The Clash Between Religion and Science
A new study shows that 62 percent of scientists do not believe in God.
July 3, 2007 — -- Here's one reason why the war between science and religion cannot be resolved. Most scientists do not believe in God.
That's one of the findings in a huge study of leading scientists at the 21 top-rated research universities in the United States. And there's more:
The landmark study was conducted by sociologist Elaine Howard Ecklund at the University at Buffalo, and Christopher P. Scheitle of Pennsylvania State University. Ecklund said it's the first study in decades of the religious beliefs and practices of "elite academics," and it included 271 in-depth interviews with leading scientists, some of which lasted several hours.

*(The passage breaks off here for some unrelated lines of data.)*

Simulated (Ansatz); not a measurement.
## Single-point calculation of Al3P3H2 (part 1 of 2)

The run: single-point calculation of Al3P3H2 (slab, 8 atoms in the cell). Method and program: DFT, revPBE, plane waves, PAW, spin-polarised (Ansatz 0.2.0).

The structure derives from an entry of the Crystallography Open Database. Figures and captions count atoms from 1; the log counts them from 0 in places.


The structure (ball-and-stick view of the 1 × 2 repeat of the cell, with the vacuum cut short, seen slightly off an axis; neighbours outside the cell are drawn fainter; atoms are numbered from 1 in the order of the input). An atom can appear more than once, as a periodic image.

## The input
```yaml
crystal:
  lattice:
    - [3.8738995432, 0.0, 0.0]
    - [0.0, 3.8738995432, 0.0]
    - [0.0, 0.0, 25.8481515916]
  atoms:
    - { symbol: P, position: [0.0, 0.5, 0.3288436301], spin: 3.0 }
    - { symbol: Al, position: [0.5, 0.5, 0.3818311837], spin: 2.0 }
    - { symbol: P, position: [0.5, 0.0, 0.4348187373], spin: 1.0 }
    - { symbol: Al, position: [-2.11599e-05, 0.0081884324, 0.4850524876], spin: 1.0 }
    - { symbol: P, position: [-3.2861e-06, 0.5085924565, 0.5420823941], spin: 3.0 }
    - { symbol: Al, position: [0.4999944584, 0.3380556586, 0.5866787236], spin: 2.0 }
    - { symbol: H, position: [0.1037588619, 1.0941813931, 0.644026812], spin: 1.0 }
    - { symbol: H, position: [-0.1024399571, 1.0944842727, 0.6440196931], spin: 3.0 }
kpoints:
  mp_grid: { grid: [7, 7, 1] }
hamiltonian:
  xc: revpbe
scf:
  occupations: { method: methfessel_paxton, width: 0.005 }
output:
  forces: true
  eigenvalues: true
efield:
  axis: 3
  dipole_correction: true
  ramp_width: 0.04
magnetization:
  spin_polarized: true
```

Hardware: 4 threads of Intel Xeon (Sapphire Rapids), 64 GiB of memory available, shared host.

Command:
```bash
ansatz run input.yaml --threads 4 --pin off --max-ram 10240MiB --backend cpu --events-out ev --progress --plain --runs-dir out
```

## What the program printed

She notes that the participants may not be representative of scientists as a whole, because they are the superachievers in their fields, men and women who are obsessed with science. But the findings are important, she said, because these are the people who shape the scientific attitudes and goals of the nation's academic communities.
The clash between science and religion is as old as science itself, but it seems especially heated -- and particularly important -- these days because of burning issues ranging from evolution to stem cell research. It may seem that scientists tend to shy away from discussing religion, but Ecklund did not find that to be the case. About 75 percent of the scientists she surveyed, through a professional polling organization, agreed to participate in the study, a surprisingly high number. None of their names are being released.